With this second round of Quantitative Easing (dubbed "QE2"), the Federal Reserve is pouring $600 billion in new money into the economy. The Fed is not literally printing all those dollars, but in a modern equivalent, it’s creating the added billions in its computers.
In “American Sauce” this week, we lay out the basics of QE2, what it is, how it works and what it means. We'll go over the Fed's hopes: that it lowers interest rates, sparks more lending, sends more money into the stock market and ultimately, creates more jobs. But you will also hear why the policy has fierce critics, from economist Allan Meltzer to Tea Party heroine Sarah Palin: It could produce another speculative bubble on Wall Street, cause significant inflation, infuriate economic allies and it may not work.
Desjardins does this report in a different way (it's a new show, so, yes, we are trying new things): laying out Quantitative Easing, in front of an audience of two, (a business professor and his MBA padawan), selected specifically to make sure she is not oversimplifying or leaving out any important points of view. Yes, we are trying to keep it real.
This week's episode also hits on four stories with big impact that received small headlines:
-More very bad news from the Postal Service
-A similar downer about health insurance
-The Supreme Court punting on a huge issue
-How far Congress has gone toward meeting its major deadlines this month and next (hint: not far).
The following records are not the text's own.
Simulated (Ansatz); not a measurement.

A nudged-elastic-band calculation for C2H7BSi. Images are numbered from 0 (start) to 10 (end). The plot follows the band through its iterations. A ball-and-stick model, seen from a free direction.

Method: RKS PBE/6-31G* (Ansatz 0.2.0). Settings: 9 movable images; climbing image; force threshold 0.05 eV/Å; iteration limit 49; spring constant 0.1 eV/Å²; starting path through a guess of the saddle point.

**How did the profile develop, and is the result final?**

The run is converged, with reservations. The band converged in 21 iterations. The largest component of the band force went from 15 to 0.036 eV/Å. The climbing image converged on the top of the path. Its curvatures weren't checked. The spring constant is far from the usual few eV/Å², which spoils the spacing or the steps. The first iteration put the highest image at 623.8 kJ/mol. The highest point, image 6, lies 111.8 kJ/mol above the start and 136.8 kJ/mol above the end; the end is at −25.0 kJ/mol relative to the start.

And as Congress leaves for Thanksgiving break, we ask if it needs to meet in Washington. In Oscar Goldman-voice now: "Do we have the technology for a telecommuting Congress?" It is half-ridiculous, half-intriguing and serious.
In all, the show is dedicated to looking at Washington in a new way: focusing on the substance of issues, asking unexpected questions and relaying what the debates mean to people around the country.